MARK 8349 Multivariate Statistics Fall 2008 Professor James Hess

Office Hours: M&W 2:00-4:00

375H Melcher, 713 743-4175

Home phone 713 663-7012

Course Objective:

To learn multivariate statistical methods that uncover surprising but valid linkages between variables and explain and predict their measured values.

This should support your personal objective as a doctoral student, “to learn to do research that is publishable in the top academic journals in your discipline.” Specifically, you will learn

·  to match multivariate methods with academic research.

·  to perform multivariate data analysis (using SPSS) including:

-Multivariate Analysis of Variance -Discriminant Analysis

-Multivariate Regression Analysis -Factor Analysis

-Multidimensional Scaling -Logit Models

-Structural Equation Modeling -Cluster Analysis

·  to interpret the results and test the assumptions of a multivariate data analysis.

·  to understand academic research employing multivariate techniques.

The course is introductory in nature but aimed at moving Ph.D. students toward the frontier of empirical techniques as used in academic journals. Confidence and proficiency do not come with the first step on this journey. The goal of this course is to set you out on a path that will allow you to continually acquire additional expertise. It’s a long journey. In 2028, you’ll likely turn back to the textbook that you first read in 2008, and still learn something valuable.

This “journey” metaphor brings to mind several things. You are journeying into a land where a new language is spoken: algebraic manipulation of data stored in matrices. To be a skilled researcher, you must become conversant, if not fluent, in this matrix language. Some students in this course have already had exposure to matrix algebra in undergraduate math courses, but others will be seeing it for the first time. Both types will succeed in this course, but for those who find matrices strange and unusual, let me encourage you to take extra effort to master these algebraic techniques. It will pay great dividends in the years to come, when you feel confident to attack research that uses new data analytic methods. For this reason, an introductory problem-oriented book on matrix algebra is listed below.

You are bound to get lost occasionally in the land of multivariate statistics. I did. I still do. However, you have the opportunity to take advantage of the close personal relationships between faculty and doctoral students here at Houston. I personally offer any help you might need at any point in your development as a researcher and hope that we develop close connections this semester that will stand the test of time, so you may always come back to me with questions about how to find our way in a complicated research terrain. Do not be shy!
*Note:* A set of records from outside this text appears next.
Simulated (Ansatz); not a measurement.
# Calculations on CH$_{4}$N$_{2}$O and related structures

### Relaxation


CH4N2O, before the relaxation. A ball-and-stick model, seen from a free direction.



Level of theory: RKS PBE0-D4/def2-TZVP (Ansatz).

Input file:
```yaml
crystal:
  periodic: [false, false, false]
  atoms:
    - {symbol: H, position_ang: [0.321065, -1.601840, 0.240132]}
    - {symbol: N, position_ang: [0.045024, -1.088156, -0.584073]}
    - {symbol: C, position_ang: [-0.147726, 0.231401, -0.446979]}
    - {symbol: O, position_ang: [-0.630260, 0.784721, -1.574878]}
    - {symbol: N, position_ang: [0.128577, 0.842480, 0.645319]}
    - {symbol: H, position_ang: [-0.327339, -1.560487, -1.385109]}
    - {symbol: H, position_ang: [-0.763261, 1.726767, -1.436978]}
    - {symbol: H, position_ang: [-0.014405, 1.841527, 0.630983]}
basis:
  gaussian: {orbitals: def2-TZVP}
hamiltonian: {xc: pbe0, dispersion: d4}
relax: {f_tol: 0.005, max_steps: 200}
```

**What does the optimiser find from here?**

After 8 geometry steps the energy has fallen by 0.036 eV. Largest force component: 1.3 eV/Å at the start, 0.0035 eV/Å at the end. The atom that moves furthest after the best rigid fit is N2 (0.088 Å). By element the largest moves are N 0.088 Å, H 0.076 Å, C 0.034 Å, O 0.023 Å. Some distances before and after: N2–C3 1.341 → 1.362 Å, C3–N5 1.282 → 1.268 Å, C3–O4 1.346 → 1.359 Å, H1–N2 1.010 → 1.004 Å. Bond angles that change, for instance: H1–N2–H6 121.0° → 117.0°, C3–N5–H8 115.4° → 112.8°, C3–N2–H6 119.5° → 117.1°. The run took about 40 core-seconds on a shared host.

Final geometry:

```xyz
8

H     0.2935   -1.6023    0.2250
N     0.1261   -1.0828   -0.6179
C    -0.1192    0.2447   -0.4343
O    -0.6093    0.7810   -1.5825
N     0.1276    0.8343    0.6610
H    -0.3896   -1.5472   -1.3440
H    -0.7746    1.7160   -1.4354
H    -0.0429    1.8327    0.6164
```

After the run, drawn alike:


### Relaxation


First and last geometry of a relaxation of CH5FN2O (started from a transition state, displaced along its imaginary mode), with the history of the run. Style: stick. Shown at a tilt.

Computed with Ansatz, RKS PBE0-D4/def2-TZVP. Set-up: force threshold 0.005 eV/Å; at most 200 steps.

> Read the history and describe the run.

“The most beautiful thing we can experience is the mysterious.” Albert Einstein

Notice the word “surprising” in the above course objective. To become well-known researchers, we must continually seek mysterious and surprising results. However, science is a skeptical discipline. Many a scary “cold fusion” story has been told round the academic campfire (http://en.wikipedia.org/wiki/Cold_fusion#History). You must balance the desire to discover unforeseen relationships with the requirement that these be valid and reliable findings. Multivariate statistics helps you do this.

Learning Strategy

Just do it! Nike advertisement

Problem Sets

My learning philosophy is expressed by the Chinese proverb, “I hear; I forget. I see; I forget. I do; I remember.” To help you develop familiarity with the multivariate data analysis, you will do a half-dozen homeworks drawn from the end-of-chapter exercises (see WebCT). These involve real data. Much of class will be spent understanding the proper answers to these.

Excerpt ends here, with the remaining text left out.